Opinion
No. 7594.
April 4, 1950.
Arthur E. Babbel, Twin Falls, for appellant.
Parry, Keenan, Robertson Daly, Twin Falls, for respondent.
Robert E. Smylie, Atty. Gen., for Industrial Accident Board.
Where the employment is uncertain, occasional, at irregular intervals, without regularity, and for a limited and temporary purpose, it is casual employment and excepted from the Workmen's Compensation Law. Idaho Code, § 72-105; Flynn v. Carson, 42 Idaho 141, 243 P. 818; Rabideau v. Cramer, 59 Idaho 154, 81 P.2d 403; Orr v. Boise Cold Storage Co., 52 Idaho 151, 12 P.2d 270; Bigley v. Smith, 64 Idaho 185, 129 P.2d 658; Ross v. Reynolds, 64 Idaho 87, 127 P.2d 775; Arbogast v. Jerome Co-op Creamery, 65 Idaho 556, 149 P.2d 230. Schindler v. McFee, 69 Idaho 436, 207 P.2d 1158; Dawson v. Joe Chester Artificial Limb Co., 62 Idaho 508, 112 P.2d 494.

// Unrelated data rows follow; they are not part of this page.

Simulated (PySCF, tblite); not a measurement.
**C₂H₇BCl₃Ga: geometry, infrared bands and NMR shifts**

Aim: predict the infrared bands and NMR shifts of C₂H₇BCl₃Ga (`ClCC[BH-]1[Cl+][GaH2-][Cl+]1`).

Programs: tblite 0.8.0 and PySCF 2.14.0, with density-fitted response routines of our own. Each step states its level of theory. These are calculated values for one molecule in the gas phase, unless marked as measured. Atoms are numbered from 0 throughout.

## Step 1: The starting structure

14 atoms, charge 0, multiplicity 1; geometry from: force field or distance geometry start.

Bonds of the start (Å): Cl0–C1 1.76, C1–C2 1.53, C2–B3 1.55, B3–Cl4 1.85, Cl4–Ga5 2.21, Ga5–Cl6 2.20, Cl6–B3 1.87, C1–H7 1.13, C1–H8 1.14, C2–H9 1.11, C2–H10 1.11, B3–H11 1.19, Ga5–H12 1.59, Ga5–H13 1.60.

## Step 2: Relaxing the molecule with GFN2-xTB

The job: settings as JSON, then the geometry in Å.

Employment in the retail lumber industry, handling, cutting and delivering lumber and lumber products to retail customers is regular not casual employment. Flynn v. Carson, 42 Idaho 141, 243 P. 818. Dillard v. Jones, 58 Idaho 273, 72 P.2d 705. Mulanix v. Falen, 64 Idaho 293, 130 P.2d 866.
II.
The length of time that a worker is employed in an established business will not operate to change regular employment to casual employment, as the statute exempts not the casual employer or the casual employee, but casual employment. Flynn v. Carson, supra; Schindler v. McFee, 69 Idaho 436, 207 P.2d 1158.
The substance of the facts as found by the Board portrays that appellant was, and for several years prior to April 15, 1949, had been engaged in trucking lumber at Twin Falls, generally with one truck driven by himself. For a short time he had an additional truck driven by his wife. He employed no one. In a small way, he bought and sold lumber at retail, having no place of business other than his home.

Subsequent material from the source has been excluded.